In school we learned how Europe was freed of the Hitler dictatorship by the American and British armies. It was only in later life I learned the role the Soviet Army played in defeating Nazi Germany. 

I know the sacrifice the Soviet people made in World War II and the gigantic battle that was waged in Stalingrad under the genius commander, Georgy Zhukov. I’ve been to Treptower Park and seen for myself a glimpse of what Mother Russia paid in defeating Germany.

While teaching German in the then Sligo RTC, now Sligo Institute of Technology, I organised a trip of students and lecturers to Moscow and the then Leningrad.

And now this terrible war. I know of the relationship between Russia and Ukraine and the long history the two nations have had. But your Excellency, Mr Ambassador I cannot for one moment make sense of what Russia is now doing. 

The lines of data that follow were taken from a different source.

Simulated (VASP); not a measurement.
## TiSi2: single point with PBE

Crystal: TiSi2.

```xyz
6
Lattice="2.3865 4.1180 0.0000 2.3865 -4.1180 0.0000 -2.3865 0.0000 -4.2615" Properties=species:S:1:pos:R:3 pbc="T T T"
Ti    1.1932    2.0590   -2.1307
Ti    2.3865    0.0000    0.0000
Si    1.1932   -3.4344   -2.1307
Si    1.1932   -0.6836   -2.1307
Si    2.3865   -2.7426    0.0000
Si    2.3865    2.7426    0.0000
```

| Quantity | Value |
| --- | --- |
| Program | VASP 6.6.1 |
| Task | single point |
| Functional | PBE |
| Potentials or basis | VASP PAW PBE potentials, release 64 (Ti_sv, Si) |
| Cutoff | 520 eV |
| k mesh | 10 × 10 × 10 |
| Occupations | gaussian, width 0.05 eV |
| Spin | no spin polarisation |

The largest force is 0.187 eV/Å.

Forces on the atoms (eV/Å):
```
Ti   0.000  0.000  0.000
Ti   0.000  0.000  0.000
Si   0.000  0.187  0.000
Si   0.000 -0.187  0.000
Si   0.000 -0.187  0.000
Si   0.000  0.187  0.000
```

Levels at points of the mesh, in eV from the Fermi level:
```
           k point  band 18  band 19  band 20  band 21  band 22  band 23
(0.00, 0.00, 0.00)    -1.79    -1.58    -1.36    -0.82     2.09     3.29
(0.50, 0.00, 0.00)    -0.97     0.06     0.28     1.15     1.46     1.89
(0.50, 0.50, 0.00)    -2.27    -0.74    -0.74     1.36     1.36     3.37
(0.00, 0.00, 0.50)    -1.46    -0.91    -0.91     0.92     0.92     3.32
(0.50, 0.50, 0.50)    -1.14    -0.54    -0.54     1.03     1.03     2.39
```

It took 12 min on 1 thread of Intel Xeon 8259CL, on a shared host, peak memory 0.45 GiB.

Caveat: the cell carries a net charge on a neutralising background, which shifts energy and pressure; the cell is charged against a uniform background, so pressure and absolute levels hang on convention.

What is this war about? Can there ever be justification for the killing of a human being? Mr Ambassador how would you react if your son or daughter were killed in Kherson or Mariupol? I recommend you read Natascha Wodin’s ‘Sie kam aus Mariupol’ - ‘She came from Mariupol’ (Rowohhlt Taschenbuch Verlag, 2019)

What would the great Russian writers think of this horror? And it is a shocking horror. At present I am reading Catherine Belton’s book ‘Putin’s People’. Have you read it and if so would you make a comment on it? One of the best books I have ever read is Vasily Grossman’s ‘Stalingrad’. I keep thinking of the irony that Grossman was a Ukrainian.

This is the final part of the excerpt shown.